Investigative journalist Christo Grozev, who led research into the shocking incident, said a team of experts agreed the wartime chemical was the most likely one used in the attack.

It has since emerged the billionaire felt so unwell that he asked the scientist examining him if he was dying, reported the New York Times.  

On March 16, the European Union imposed sanctions on the Chelsea-owner as it updated a list of individuals facing asset freezes and travel bans over their ties to Russian President Vladimir Putin’s government.

Abramovich is worth up to £12billion and owns a £150m Kensington mansion, a £22m penthouse, and more than £1.2bn of yachts, private jets, helicopters and supercars based in Britain and around the world

Montenegro is not in the EU, although it is expected to join in 2025, and the port of Tivat was being used by several Russian superyacht owners.

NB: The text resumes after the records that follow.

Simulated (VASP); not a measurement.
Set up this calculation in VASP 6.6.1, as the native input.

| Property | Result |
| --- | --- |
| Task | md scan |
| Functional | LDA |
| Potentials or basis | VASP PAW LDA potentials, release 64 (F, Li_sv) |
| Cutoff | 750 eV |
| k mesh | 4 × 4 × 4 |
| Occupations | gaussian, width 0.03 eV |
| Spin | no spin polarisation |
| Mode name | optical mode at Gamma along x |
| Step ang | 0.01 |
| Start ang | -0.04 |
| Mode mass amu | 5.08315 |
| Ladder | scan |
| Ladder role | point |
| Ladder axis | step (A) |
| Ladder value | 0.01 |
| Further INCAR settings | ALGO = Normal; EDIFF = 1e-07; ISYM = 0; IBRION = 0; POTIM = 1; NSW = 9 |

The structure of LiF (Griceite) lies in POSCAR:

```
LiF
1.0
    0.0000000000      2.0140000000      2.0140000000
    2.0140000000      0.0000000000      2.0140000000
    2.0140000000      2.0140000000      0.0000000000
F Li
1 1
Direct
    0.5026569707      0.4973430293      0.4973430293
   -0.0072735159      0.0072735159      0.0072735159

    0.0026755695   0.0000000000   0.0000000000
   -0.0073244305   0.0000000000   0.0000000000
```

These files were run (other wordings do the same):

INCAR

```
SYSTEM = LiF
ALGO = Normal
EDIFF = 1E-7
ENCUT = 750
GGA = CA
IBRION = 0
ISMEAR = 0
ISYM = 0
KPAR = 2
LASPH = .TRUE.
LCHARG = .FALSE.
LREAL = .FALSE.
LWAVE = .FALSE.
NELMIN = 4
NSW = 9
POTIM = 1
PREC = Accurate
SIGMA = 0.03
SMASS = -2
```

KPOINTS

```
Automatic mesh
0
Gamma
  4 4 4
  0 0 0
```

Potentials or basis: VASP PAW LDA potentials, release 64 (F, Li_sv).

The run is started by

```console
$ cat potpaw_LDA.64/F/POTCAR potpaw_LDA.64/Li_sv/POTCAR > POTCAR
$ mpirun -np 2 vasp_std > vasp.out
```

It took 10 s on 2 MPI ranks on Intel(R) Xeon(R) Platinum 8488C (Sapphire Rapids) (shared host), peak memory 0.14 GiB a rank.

The country then signed up to EU sanctions against Russia after the invasion of Ukraine, possibly putting Solaris at risk of being seized if it had stayed in the port.

Nato-member Turkey has close ties to both Russia and Ukraine. It has criticised Moscow’s invasion of Ukraine but has also positioned itself as a neutral party trying to mediate between the two.

Turkey has closed the Turkish Straits connecting the Black Sea to the Mediterranean Sea to most Russian warships but has not imposed sanctions on Russia or shut down its airspace to Russian flights.

According to the Financial Times, Mr Abramovich has a fleet of five yachts – including Solaris – worth a collective £760m, with one even larger boat measuring 163 metres called Eclipse, worth £540m, moored in the Turkish port of Marmaris.